Maybe just starting with the Advantage system, we just put out our performance update of the Advantage system, which we launched about a year ago. It’s really important to us at D-Wave that we’d constantly be iterating and taking customer feedback and making our products more useful. Even within a certain product generation like the Advantage product, it’s really important that we continue to improve that and drill down to the best possible version of that product.
One year later, here we are with our performance update, and it came with a lot of important improvements to its ability to contribute to problems, even when you’re using the quantum computer directly. Most notably, it has better noise characteristics. It solves these low-level sampling problems better, and it also has more qubits and more connectivity in the sense that it has a better working graph, which allows us to access bigger and more complex problems than we were able to solve a year ago. Both of those have had an impact on our ability to use this quantum computer both directly and in the context of our hybrid algorithms.
Actually, I’m really proud of myself for that segue, because that brings me into our new hybrid solver, which is our new constrained quadratic model solver that’s available in Leap right now. As I mentioned before — but it’s worth emphasizing, even though it sounds like you’ve talked about this before — our hybrid solvers are solvers that combine both classical and quantum resources. One of the benefits of doing that is that it allows you to solve more abstract problem classes than the quantum computer can solve directly.
Our quantum computer solves a problem called an Ising problem, also known as a QUBO, also known as a binary quadratic model. That problem class is very flexible and very powerful, but frankly, most industrial-optimization engineers aren’t thinking about QUBOs. They’re thinking about constrained problems — problems like, “I want to route my trucks, but my trucks have a total mileage of 100 kilometers before they run out of gas” or “I need to do maintenance at least every three days.” These are hard requirements on the problem class that if you’re outside of that regime — if you return a route that a truck goes 101 kilometers — it’s not valid. It’s not useful to anybody.

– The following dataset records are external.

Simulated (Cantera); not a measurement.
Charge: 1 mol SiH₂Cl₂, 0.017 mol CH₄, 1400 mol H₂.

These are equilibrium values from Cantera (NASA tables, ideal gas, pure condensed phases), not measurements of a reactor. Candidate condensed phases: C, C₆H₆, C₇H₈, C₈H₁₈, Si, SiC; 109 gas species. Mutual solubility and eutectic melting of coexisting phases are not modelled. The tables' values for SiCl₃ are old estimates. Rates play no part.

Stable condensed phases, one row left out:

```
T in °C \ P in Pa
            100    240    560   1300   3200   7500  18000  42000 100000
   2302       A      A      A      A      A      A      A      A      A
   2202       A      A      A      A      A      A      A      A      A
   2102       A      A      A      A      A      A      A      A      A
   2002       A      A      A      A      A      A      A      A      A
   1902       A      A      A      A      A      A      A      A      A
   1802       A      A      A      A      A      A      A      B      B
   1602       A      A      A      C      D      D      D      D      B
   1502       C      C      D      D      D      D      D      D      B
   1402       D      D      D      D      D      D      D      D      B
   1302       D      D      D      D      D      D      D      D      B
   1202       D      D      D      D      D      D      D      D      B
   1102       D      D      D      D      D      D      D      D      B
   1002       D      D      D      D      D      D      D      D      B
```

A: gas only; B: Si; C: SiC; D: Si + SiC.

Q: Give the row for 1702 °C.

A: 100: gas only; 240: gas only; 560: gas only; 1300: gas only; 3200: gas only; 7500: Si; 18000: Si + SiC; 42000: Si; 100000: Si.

These sorts of hard constraints show up all the time in practical problems, and our new constrained quadratic model solver allows users to specify these hard constraints natively, which is to say that they can say them — well, at least, by computer science standards — in plain English, as opposed to before, where you had to do some convolutions in order to express your constraints in the formalism of the Ising problem.
This has had an amazing, immediate impact on our customer engagements. I can tell you that all of our customers have been excited about this, and many of them are already making use of it, and it’s been a huge benefit both in terms of their ability to express the problems they want to solve and then, also, subsequently, in the performance that they’re getting on those problems. For instance, that multivehicle routing problem, you can actually get better performance on that problem than we were getting six months or nine months ago, by using this constrained quadratic model solver.
The other cool new thing that’s coming in Ocean, we have released a road map for our new gate-model system and our updates to the Advantage product going forward, and that’s been really useful for us to be able to now engage with customers and show them this is where we’re heading, and you can start positioning the different approaches we’re taking to take that into account. That’s been a really useful thing for us to finally be able to announce to the world some of the cool stuff that we’re working on.